April 2018 -5 minutes read

This year International Roma Day and a pivotal election in Hungarian coincide. While many Hungarian politicians are promoting racial supremacy, Roma are celebrating their cultural identity as a force to achieve equality.

On April 8, 1971, Roma advocates gathered near London to proclaim the self-determination of the Roma and the national symbols of a people who did not and do not govern a nation-state. They were too advanced, in both their courage and their ethics, for their time and for ours. They made a bold step forward with far fewer resources than we have now, and in a time of less-open societies.

We, the Roma advocates of today, still struggle to articulate anything nearly as ambitious as they did. In the grander scheme of things, they set an advanced ethical standard that other Europeans still struggle to catch up with. Their proclamation was an expression of the Roma people’s wisdom and peaceful resilience in the face of confrontation and hate, which is in stark contrast to the conflict and bloodshed that has marked European political history to the present day.

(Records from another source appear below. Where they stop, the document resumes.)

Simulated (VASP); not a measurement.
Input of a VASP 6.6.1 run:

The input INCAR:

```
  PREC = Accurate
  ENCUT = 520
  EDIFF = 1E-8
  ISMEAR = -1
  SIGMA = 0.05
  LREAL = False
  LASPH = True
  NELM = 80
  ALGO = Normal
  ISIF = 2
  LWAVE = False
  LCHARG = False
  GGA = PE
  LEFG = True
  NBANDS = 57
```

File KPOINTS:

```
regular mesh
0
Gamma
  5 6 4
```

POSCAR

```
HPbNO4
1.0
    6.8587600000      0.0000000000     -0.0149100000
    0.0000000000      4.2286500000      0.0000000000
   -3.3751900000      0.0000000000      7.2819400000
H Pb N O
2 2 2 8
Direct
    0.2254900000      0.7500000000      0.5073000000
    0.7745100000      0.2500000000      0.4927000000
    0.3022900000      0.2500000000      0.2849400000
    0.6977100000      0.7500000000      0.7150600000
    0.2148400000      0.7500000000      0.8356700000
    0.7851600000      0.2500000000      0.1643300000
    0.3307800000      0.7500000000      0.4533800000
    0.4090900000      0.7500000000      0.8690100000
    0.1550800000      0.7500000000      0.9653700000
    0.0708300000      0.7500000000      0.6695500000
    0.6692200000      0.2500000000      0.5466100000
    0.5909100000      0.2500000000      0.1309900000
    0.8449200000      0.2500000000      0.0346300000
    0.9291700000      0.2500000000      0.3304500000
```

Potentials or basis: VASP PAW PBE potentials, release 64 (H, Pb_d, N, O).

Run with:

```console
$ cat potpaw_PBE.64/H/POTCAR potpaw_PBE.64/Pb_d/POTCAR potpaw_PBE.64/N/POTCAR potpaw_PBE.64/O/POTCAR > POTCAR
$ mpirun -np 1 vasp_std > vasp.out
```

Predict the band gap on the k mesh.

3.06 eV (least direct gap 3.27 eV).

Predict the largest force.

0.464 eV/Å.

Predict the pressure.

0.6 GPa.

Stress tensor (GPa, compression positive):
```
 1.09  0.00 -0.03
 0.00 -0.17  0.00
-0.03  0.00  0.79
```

On April 8, coincidentally or not, Hungary will hold national elections. This convergence of International Roma Day and Hungarian election day gives us an opportunity to reflect on the wider argument about identity politics. Just a few days ago, Gideon Rachman of the Financial Times [paywall] analyzed politics in Hungary, among other countries, and argued that identity politics is fundamentally illiberal and dangerous, regardless of whether it comes from the left or the right of the political spectrum. Rachman’s argument, shared by other observers, is that it should be up to individuals to shape their own identities and that the best way to protect the rights of Jews and Muslims is to treat them as individual citizens with the right to equal protection under the law.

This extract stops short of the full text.